Flickr is a great tool for organizing a collection. You can upload your photos and apply titles, tags and descriptions, which is a sneaky way of cramming a lot of indexed data into an invisible database. (You probably do that already, so why not reap the benefits?) The great thing about it is that you can use the indexing metadata to easily search and sort your collection by a variety of criteria. Naturally, because it’s flickr, you can also share information about your collection as well as visually share the collection itself.
An example is my super ball collection, twenty years in the making, containing 325 items (not including jacks) which I photographed and organized using flickr.
Below is an 18 x 18 mosaic of 324 pictures of the items in my collection of super balls (and closely related objects), ranging from the size of a kumquat to the size of a pomelo. Read on to learn about some of the tricks and tools (such as making mosaics) that you can use for your collections.
While photography has its own challenges (see photo), one of the most important tasks comes after you have taken the pictures. You must decide on how to name and categorize your photos. It is best to include as much information as possible when you do your initial tagging. Although flickr does have a variety of ways of adding tags anytime, it is much more efficient to do it all at once.

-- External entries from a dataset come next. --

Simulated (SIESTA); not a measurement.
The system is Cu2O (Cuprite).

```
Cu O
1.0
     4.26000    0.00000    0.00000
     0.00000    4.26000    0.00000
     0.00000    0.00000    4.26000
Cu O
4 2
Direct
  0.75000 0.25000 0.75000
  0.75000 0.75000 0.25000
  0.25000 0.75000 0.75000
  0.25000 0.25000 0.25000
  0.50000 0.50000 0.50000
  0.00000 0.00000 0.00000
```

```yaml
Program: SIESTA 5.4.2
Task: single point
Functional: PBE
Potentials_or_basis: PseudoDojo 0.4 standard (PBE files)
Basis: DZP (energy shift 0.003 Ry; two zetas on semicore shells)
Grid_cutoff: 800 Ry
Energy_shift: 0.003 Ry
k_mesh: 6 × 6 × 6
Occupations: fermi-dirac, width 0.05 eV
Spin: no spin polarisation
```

Each photo title in the super ball collection includes a (rather arbitrary) catalog number for each item. The size (18.5 mm to 115 mm) is included in the description, as well as any narrative information pertinent to that individual item, such as whether it was a gift and from whom. Some of the categories used for tagging were color, transparency, texture, pattern, and whether anything was inside the super ball. Most of the items receive multiple tags in any given category.
Deciding on classifications and inputting the tags is the hard part. Once all of the tags are in place your collection is searchable, and you can make sets based on any of the criteria used.
The basic naming and tagging protocol used for the super balls is below:
- Is it a super ball?
- If yes: name begins with SB
- If no: is it a ball?
- Does it have something inside?
- if yes tag: inclusions, tag: name of item(s) inside
- What texture?
- What color(s)?
- Transparency level?
- What pattern?
- Is it painted?
- Was it formed in two halves?
- If yes, tag: half
Only two of my super balls are actually name-brand Super Balls, and they are tagged wham-o. Here are several sets based on the criteria above, including solid colors, swirls, blue, and (slightly more specific) glitter super balls with a plastic film inside. All of the super ball sets are gathered into a flickr collection. Flickr collections are a recent feature which allow you to group sets and collections, and they are particularly useful when you are working with photographs of collections.
This ball fits into a lot of the categories. Being half foam, it is not entirely super ball, so the name starts with BA. It is both “smooth” and “textured,” “swirl”, “opaque,” “pink,” “blue,” “white,” and formed it two halves, so it gets “half” as well. It shows up in both the blue and swirl sets.
One last detail included was to take a picture of the stands used in the pictures to provide a bit of a size reference.
There are many tools you can use with flickr. One very useful one is a mosaic maker. This particular tool can compile up to 36 of your pictures into one image. A set of 324 pictures of mug shots (no group shots) and was run through the mosaic maker to make nine 6×6 mosaics which were run through the mosaic maker again to make the mosaic above. The mosaic gives a totally different view of the collection than the picture of the balls on their shelf. This gives you a great way to share your collection visually.The social aspect of sharing your collection shouldn’t be overlooked. There are many flickr groups related to collecting (such as this collecting group) and you are likely to find aficionados in your area of interest. If you can’t find a group for the items you collect, you can always start one. Here’s my new super ball group, since, believe it or not, there wasn’t one already. There is already a group dedicated to balls in general, and they will probably get a few contributions from me, but it will be interesting to see who else likes super balls in particular.
One thing to keep in mind is that for a large collection, you will almost certainly want a flickr pro account to have access to unlimited uploads. If you are (for example) thinking of cataloging your antiques collection for insurance purposes, the $25 annual fee would likely be a good investment. It seems like a reasonable price for off-site documentation storage, which is always a good idea in case something should happen to your collection. While super balls are not particularly worrisome in terms of theft or even natural disaster, cataloging the collection has answered one of my nagging questions: how many? There are 278 super balls, and another 47 miscellaneous balls and bouncy things.
Although it has very little to do with collecting, it is not possible to leave the subject of super balls without mentioning the wonderful Bravia advertisement featuring 250,000 super balls bouncing in San Francisco. Only a few orders of magnitude more than my collection!